Up until now the class schedule has consisted of time spent equally between sil lim tao form and exercises based on the form, with a little bit of chi sau for those who have previous experience. Now that we have a stable core group of about 10 students who have been with us for 5 months+, we will start spending more time working on the core of our practice, which is dan chi sau (single sticking hands).
When Mark, Jon and myself train together during the last 5 years we have almost exclusively worked on dan chi sau. Our view is that when most people use two hands they tend to cheat themselves by leaning, pushing, using speed, tricks etc. Basically if you try to use predetermined movement or move quicker than your sensory ability can assimilate, you are not training the awareness needed to reach a higher level of ability.
The dan chi sau we will now teach is not going to be the same as you have learned elsewhere. It will start as a co - operative exercise but as it develops there is no limitation in how you allow your joints to rotate and if you choose to hit or defend. Dan chi sau allows you to a chance to refine the structure and awareness you have developed in form practice whilst under pressure. It is hard to explain in writing the processes involved, but the key is finding a way to balance your partner's force without using tension, so you are free to rotate your limbs and affect their structure/balance. Ultimately you want to be able to strike your partner, but in a manner in which they are not free to strike back. The difficulty lies in the fact they are attempting the same thing.

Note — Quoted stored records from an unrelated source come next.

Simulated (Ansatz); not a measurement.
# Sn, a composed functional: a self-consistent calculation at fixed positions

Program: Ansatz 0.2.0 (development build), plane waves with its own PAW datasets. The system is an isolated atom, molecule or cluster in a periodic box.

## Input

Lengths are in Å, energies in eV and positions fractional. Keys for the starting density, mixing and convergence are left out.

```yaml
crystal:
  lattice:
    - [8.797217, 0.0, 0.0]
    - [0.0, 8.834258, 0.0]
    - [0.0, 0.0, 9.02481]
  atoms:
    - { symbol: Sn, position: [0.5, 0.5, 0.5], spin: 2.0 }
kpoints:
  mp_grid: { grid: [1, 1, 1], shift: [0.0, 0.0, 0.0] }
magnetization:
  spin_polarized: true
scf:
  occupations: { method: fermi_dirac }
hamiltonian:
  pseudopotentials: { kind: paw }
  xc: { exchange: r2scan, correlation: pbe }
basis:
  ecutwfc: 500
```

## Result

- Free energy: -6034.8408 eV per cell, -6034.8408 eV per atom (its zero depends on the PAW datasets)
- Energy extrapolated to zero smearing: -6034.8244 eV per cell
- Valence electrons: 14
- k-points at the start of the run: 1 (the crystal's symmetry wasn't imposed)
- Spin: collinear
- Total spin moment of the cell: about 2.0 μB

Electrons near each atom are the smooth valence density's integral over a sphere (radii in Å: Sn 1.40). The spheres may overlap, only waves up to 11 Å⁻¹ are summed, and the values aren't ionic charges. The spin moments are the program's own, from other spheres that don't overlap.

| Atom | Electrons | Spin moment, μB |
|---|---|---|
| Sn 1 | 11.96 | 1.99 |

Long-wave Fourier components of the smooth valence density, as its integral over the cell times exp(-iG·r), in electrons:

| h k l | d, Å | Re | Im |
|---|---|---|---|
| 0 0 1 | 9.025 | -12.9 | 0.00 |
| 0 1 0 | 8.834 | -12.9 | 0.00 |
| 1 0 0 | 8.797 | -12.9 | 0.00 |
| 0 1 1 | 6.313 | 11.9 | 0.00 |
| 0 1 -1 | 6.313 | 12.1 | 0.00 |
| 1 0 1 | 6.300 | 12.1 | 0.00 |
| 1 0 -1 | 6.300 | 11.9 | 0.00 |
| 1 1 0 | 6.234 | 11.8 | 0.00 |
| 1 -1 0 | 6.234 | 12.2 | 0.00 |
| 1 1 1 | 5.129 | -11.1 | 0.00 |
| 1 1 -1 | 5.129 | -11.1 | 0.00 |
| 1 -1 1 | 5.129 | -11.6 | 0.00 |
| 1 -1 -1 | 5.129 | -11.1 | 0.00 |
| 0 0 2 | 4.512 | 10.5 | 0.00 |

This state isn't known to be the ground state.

None of this means that I do not believe using two hands is not fundamental to wing chun practice. It is just that two hand practice should be viewed as single hand done with both arm simultaneously. The objective should not be to roll your arms around in a dead movement, it is about obtaining the connection, finding the partners balance and releasing into it. I do not like the idea of training in order to build stamina to roll for hours, although it is enjoyable and addictive it misses the point of wing chun. You need to be able to deliver your mass into your partner quickly, brutally with minimum risk to yourself. That is the crystallisation of all you have been practicing.
So for the next six months those who have been attending regularly will work with one of us 3 during each class so we can pass on the key principles. Once you get it right two hands is a lot easier and that will allow you to work on what is the proper focus of the chum kui form; rotating your mass into your opponent.